Back in the innocent days of 1967-70, I attended Benjamin Franklin Junior High School in the Wayne-Westland Community School District in Michigan. District motto: “Absolutely, entirely, completely dedicated to mediocrity.” Like most junior high schools, grades 7-9, it mysteriously has been transformed into a middle school, grades 6-8.

In 1967-68, Franklin had a simple dress code: Nice shirt and slacks for boys; skirts or dresses for girls with the hem below the knee. Fridays were “casual days,” allowing jeans and t-shirts. Students “tested authority” by wearing casual clothes on Mondays through Thursdays, getting a reprimand or being sent home. Girls, this was the miniskirt year, wore their skirts above their knees.

Then came the Feb. 24, 1969 U.S. Supreme Court ruling, Tinker vs. Des Moines Independent Community School District. It was one of a series of Warren Court rulings demonstrating there was nothing “independent” about that or any other local public-school district in America; that the schools were not controlled by parents or the local school board, but by the courts, the federal education bureaucracy and the teachers’ unions.

The decision concerned arm bands worn by students in 1965 protesting the Vietnam War. The court said the students had a First Amendment right to wear them. Franklin implemented the decision by throwing out the dress code, allowing jeans and t-shirts, including by girls, at any time.

Being a natural reactionary, I stopped wearing jeans to school, even on Fridays.

Fast-forward to 2015. Now there’s one thing no longer considered protected speech for public-school students: Old Glory.

According to CBS San Francisco: “The United States Supreme Court has denied an appeal from former Morgan Hill high school students who were ordered to turn their American flag tee-shirts inside out during Cinco de Mayo celebration at their school in 2010.”
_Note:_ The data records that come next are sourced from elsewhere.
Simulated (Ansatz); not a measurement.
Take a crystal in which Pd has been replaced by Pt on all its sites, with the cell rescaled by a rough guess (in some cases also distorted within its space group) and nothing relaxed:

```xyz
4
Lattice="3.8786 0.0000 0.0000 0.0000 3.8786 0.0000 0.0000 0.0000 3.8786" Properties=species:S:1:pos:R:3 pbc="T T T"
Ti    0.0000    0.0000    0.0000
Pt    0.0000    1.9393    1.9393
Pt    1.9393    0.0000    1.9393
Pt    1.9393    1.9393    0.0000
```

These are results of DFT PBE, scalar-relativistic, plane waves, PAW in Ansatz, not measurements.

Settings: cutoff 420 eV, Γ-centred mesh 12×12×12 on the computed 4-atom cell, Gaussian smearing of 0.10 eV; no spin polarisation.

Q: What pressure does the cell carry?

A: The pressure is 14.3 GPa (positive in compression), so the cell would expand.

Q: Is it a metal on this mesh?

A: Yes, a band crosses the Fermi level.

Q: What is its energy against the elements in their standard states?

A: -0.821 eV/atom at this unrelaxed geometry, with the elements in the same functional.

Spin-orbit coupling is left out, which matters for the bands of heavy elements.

The school had cited the Tinker decision, which had allowed bans of something that could “materially and substantially interfere” with school operations. The U.S. 9th Circuit Court of Appeal upheld the school’s action, which now is the law, at least under its jurisdiction, because of the high court’s inaction. Both conservative and liberal commentators decried the action on free-speech grounds.

But this isn’t something conservatives should get in a tizzy about. Sure it’s an outrage. But as I keep saying, we’re always going to lose these cases. Rather, conservatives should pull their kids out of the public schools, either send them to decent private or parochial schools, or homeschool them. The “public” schools aren’t your schools anymore. Time to leave.